I’ve always had trouble but it’s getting worse. Right now I can’t  decide on the sort of work I want to do  and even more pressing, I can’t decide what to do with my bathroom.

Because the blue and yellow journey is a comprehensive one, I consider all incidents and thoughts as inter-related. If I can’t decide about my bathroom, what does that say about my life in general and most particularly, what does it say about the work I want to do?

I’m an text-book Libran, which means I get swayed by the last expert opinion I received. There is no end of experts when it comes to work and bathrooms. So, what’s a gal to do? Give into the most persuasive, because he’s had 30 years in the same bathroom business  and he simply takes the deciding over? Or go with the other guy, who seems adept and who just does what you tell him - after all you’re the boss of your own bathroom?

Do you take a job advertised in a paper or website because it’s sort of a match, and it’s like what you’ve done in the past. Or do you take a different tack altogether?  Should you determine own work-life mix, with a portfolio approach of skills and talents and abilities and place it out there in the world to see where and how it hits the mark?

So in true Libran fashion, I’ve been sitting with the problem;  actually I’ve been sitting in the problem.

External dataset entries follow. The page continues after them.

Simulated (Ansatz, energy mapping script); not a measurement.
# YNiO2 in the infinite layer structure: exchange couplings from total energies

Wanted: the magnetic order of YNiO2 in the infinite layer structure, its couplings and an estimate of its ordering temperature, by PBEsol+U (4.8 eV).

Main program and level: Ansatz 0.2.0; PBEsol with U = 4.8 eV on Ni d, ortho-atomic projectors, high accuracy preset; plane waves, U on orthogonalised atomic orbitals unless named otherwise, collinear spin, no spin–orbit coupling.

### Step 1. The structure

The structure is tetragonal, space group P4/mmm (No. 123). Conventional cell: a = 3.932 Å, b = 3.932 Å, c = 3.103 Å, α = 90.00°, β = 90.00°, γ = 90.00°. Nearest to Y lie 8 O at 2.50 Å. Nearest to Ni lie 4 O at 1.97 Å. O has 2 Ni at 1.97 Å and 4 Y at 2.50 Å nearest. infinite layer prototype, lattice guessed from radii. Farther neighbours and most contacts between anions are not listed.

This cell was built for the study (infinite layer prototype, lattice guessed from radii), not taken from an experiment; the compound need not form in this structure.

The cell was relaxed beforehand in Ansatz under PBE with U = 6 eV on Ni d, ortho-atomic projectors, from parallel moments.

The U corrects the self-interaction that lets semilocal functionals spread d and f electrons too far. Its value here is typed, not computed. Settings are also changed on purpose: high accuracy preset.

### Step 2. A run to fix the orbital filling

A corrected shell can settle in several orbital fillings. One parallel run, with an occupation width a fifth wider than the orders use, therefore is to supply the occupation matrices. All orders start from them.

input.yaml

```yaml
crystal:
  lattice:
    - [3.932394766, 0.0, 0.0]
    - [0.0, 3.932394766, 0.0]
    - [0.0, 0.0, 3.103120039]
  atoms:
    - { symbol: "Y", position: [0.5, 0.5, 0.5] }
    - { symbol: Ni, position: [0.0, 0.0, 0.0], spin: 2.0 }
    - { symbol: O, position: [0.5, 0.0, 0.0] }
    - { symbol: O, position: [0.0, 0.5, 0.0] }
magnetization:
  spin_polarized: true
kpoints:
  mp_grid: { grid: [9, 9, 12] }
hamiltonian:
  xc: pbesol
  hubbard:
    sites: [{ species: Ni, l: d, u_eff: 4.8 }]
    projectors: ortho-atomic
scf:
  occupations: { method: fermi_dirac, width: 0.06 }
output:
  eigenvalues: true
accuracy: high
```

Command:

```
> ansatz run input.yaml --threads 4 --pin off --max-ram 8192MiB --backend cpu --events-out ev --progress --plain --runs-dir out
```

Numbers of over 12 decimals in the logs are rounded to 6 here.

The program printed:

I’m seeing a career coach to figure out how to change the work-life mix. What’s my value added proposition?  What can I do that others can’t?  And does anyone want what I do?  Right now, in the Public Service, there’s a  lot of not wanting what I do. But that’s cool, I’ve had a good soak. It’s like starting off in a nice hot bath but having to continually top it up the longer you stay in. The longer you stay in of course, the more wrinkled you get, and the more relaxed you become.

Because my bloke used to do be my coach and he’s no longer here, I now have to pay for those skills.  I’m OK with that because the bulk of the coaching is self-directed.  The value in seeing someone like a  coach is that you allow youreself a time and place to tackle just that topic.  You talk about wishes, dreams, ambitions and you listen for negative self-talk and limiting thoughts. 

So it’s no surprise I talk to the coach and the bathroom guys about the same stuff - I need more space. Ergo I need to get rid of the bath. 

Baths have had their day. When the dam levels were high and it was OK to lay about and relax That’s not this day. This day is a day for movement. Moving to the right space where I can do what matters to me. Moving around in more space, to change and grow and develop more skills.  This is not a day to submerge ideas and talent in a luke-warm environment,  which, if left unattended becomes soporific. This is a brand new day for doing what I do best of all with people that want what I do. This is a day for change.